Scalar Equations!

[Saad]

Scalar equations such as y=2x+3 actually generate POINTS which are collinear. A vector equation, as the name implies, generates VECTORS, and these vectors are definitely NOT COLLINEAR.

How then can we say that an equation such as
r = (2,1,3) + t(1,2,4) is the "equation of a line"?

Also, why is it not possible to produce a scalar equation for a line in 3-D?

[pmb_phy]

Originally posted by Saad
Scalar equations such as y=2x+3 actually generate POINTS which are collinear. A vector equation, as the name implies, generates VECTORS, and these vectors are definitely NOT COLLINEAR.

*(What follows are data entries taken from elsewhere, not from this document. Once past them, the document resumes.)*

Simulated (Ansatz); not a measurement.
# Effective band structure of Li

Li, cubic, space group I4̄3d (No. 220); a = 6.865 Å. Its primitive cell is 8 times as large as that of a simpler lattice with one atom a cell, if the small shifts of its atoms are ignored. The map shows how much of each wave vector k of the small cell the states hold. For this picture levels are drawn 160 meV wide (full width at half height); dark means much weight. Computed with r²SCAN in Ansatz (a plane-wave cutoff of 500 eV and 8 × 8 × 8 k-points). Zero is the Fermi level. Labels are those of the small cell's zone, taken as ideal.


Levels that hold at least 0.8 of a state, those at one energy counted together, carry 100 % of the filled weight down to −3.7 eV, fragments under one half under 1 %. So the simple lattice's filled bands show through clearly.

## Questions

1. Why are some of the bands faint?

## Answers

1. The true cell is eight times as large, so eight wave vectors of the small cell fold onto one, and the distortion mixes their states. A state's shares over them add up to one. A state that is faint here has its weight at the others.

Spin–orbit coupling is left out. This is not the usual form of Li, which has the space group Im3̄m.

How then can we say that an equation such as
r = (2,1,3) + t(1,2,4) is the "equation of a line"?

Also, why is it not possible to produce a scalar equation for a line in 3-D?

Consider the physical meaning of the vector r. That is called the position vector. It represents a spatial displacement from a point called the origin. The tip of the vector defines a point and it is that point we are refering to as the position.

Since r is the position vector which traces out a line, i.e. the tip of the vector traces out a line, the its called the equation of a line. Likewise the tip of the vector

\mathbf{r} = cos \theta \mathbf{i} + sin \theta \mathbf{j}

traces out a circle. Therefore one can say that this is the equation of a circle.

[matt grime]

It is possible to produce a set of scalar equations that generate a line in R^3

eg the line (1,2,3) + t(2,3,1) is also described as

(x- 1)/2 = (y-2)/3 = z-3


just as the original scalar equation you gave is expressible as a vector equation:

L = (0,3) +t(1,2)

[selfAdjoint]

It is possible to produce a set of scalar equations that generate a line in R^3

eg the line (1,2,3) + t(2,3,1) is also described as

(x- 1)/2 = (y-2)/3 = z-3


just as the original scalar equation you gave is expressible as a vector equation:

L = (0,3) +t(1,2)

This is called a parametric rep, with t as the parameter. For three dimension look up "direction cosines".